The Foreign Minister of China is tweeting Mao speeches regarding Chinese resistance towards the US, so it's safe to say they likely aren't going to capitulate anytime soon.
It's what happens when someone tells Trump that China shut off supplies used to make USA's consumer economy functional.
OMG was this a recent press conference or something??
Will probably see further movements from the PRC to sell off US treasury bonds and shifting more away from the dollar in general, along with tighter export restrictions on rare Earth. China already said they won’t keep increasing tariffs, but they seem dedicated to not backing down, and they have the Material means to actually resist US trade aggression.
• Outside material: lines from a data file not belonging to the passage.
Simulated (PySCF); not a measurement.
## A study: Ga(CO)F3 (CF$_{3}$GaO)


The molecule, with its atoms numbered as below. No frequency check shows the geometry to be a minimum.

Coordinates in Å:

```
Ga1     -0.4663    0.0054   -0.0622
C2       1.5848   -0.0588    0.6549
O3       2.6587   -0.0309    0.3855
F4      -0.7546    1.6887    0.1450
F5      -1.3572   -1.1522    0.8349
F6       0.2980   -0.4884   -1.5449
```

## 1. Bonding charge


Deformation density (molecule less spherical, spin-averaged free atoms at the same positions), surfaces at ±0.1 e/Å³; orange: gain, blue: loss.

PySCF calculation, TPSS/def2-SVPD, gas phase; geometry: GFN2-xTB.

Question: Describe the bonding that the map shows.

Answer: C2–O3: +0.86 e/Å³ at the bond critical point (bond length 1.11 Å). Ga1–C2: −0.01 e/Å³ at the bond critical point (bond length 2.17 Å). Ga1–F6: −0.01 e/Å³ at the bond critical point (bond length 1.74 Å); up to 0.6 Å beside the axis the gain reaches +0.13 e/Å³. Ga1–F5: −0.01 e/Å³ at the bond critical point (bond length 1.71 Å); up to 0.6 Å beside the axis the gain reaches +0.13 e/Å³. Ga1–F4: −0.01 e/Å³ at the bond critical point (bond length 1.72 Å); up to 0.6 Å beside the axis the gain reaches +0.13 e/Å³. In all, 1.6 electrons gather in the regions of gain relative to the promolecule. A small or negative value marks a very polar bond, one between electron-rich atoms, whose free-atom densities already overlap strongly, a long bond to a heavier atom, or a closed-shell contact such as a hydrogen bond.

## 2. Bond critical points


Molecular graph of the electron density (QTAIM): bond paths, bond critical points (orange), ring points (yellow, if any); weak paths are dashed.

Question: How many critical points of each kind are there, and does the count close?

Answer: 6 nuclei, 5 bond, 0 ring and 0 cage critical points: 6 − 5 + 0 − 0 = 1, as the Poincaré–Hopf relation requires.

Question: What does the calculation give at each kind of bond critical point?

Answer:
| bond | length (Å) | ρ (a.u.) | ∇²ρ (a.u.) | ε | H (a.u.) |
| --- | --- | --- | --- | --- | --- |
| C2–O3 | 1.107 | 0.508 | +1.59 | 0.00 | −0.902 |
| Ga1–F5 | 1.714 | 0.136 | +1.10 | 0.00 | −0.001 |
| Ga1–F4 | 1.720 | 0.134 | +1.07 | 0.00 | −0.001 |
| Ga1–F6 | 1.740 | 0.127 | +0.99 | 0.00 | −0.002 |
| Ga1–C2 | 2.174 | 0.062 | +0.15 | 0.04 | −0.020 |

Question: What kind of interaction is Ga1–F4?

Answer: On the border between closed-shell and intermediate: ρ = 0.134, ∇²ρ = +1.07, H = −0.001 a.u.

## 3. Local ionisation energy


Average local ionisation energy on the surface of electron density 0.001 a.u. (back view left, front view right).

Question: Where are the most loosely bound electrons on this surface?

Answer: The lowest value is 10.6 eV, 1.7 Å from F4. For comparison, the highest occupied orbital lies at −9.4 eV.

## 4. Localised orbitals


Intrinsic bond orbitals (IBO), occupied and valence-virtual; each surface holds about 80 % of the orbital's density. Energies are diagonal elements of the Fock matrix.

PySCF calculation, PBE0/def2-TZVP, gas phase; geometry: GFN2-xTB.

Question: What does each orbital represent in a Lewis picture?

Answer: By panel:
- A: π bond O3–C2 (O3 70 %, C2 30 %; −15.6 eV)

What would be incredibly based is if the PRC starts paying off loans in Africa with its dollars, decoupling the Global South from the US even further. Gets rid of dollars and debt in the Global South, potentially freeing up new customers for goods produced in China and strengthening ties.
American politicians tend to ignore that China has been an empire for two millennia, so the century of humiliation may be an outlier.
What would be incredibly based is if the PRC starts paying off loans in Africa with its dollars, decoupling the Global South from the US even further. Gets rid of dollars and debt in the Global South, potentially freeing up new customers for goods produced in China and strengthening ties.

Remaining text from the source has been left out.